Criminals on prowl-It is standard police working to falsify its records and create eveidence to implicate people
Wrongful confinement, falsification of evidence are standard police procedures by JAVED IQBAL 9th Oct
Whistleblower and intelligence officer Sanjiv Bhatt was arrested for Section 341 (wrongful restraint), Section 342 (wrongful confinement), Section 189 (injury to public servant) and Section 193 and 195 (falsification of evidence) on 30 September 2011. There aren't many people who think his arrest isn't politically motivated, but if these charges were to be applied to the police machinery across the country, then a whole lot of them would/should be arrested, as "wrongful confinement" and "falsification of evidence" is almost standard operating procedure.
Jairam Khora, a sarpanch of Badapadar, Malkangiri was picked up by the Orissa police and handed over to the Chhattisgarh police on 14 September. He was detained without being charged, tortured and kept in custody for eight days and then released after he was forced to sign a statement saying he accompanied contractor B.K. Lala to pay off the Maoists on behalf of Essar Steel.

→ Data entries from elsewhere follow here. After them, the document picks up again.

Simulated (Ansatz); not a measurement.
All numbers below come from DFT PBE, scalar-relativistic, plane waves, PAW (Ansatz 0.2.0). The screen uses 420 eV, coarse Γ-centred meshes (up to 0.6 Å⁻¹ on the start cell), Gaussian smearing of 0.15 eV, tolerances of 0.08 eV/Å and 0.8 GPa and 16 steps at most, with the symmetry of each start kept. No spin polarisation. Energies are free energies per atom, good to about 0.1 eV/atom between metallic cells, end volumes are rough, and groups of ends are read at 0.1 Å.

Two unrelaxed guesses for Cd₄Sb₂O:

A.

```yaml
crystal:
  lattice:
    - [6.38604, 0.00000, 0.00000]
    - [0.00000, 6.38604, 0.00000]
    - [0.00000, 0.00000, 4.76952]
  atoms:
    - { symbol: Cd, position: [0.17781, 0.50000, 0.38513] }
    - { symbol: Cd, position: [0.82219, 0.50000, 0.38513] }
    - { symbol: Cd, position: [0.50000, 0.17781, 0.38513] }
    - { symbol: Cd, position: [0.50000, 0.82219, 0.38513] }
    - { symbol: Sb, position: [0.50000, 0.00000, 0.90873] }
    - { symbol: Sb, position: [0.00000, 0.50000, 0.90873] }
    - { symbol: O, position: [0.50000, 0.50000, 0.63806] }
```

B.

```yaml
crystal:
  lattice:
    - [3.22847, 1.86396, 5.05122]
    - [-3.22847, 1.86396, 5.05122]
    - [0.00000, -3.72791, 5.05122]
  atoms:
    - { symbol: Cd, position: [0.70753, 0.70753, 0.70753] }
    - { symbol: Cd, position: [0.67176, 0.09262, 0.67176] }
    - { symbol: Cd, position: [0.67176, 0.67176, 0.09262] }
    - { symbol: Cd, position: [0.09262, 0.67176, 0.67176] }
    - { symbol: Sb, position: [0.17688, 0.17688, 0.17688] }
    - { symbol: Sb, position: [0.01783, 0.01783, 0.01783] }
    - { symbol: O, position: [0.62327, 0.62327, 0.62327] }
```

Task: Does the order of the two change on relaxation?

The police claims he was there on his free will, while the now-released Jairam Khora joins countless adivasis in Central India, to whom being "abducted" and "detained" by policemen is an event that takes place in frightening regularity. This is true especially for the thousands of people living in the interior forests of Bastar, who have given up on travelling to local markets, or travelling through police checkposts, over risks of being interrogated, beaten or arrested simply by association.
Recently, recorded conversations have appeared where a policeman, Mankar, is talking to adivasi teacher and alleged Maoist, Soni Sodi, who is also accused in the Essar-Maoist nexus case, claiming all the charges against her and her nephew Lingaram Kodopi (who was once locked up in the police toilet for 40 days) are fabricated. Soni Sodi was arrested in Delhi on 4 October and she fears for her life, when the same Mankar of Kirandul police station is on record telling her that "she should allow herself to be arrested and that she would be released after three months".
Now in the case of Jairam Khora and the Soni Sodi, can Section 341 (wrongful restraint), Section 342 (wrongful confinement) and Section 195 (falsification of evidence) be used on the police?
Usually, no one ever files a complaint against the police for fear of further harassment. And no one held by the police is ever released from a police station without signing a blank sheet of paper.
Meanwhile in Orissa, on 11 May 2010, 17 Kondh adivasis from the village of Samna in Narayanpatna block, were apprehended by Greyhounds, then blindfolded, handcuffed and put on a helicopter and taken to Salur police station in Vizianagaram, Andhra Pradesh. There, they were interrogated, beaten and threatened not to support either the adivasi Kondh land movement, which is fighting land alienation, the Chasi Mulia Adivasi Sangh or the Maoists who were beginning to build a base in the area as soon as state repression fell hard on the adivasi movement. They were let off on 14 May, after three days in custody.
Land movements, specifically, suffer from mountains of false cases that remain a handy method of coercion and suppression available in the supermarket of state violence. On 26 September this year, a group of workers alleged to be goons, had attacked anti-Posco protestors while the police watched quietly. When Satyabati Swain, mother of Ranjan Swain, one of the leaders of the anti-Posco movement, who was hurt in the attack, had gone to the police station to lodge a complaint about the assault, she was jailed for a case of "wrongful assembly" from 2008.
As of May 2011, there were a total of 178 cases on the people protesting against Posco. Seven more were added in the last five months, including a charge of murder against the leader of the movement, Abhay Sahu, who had already spent time in prison.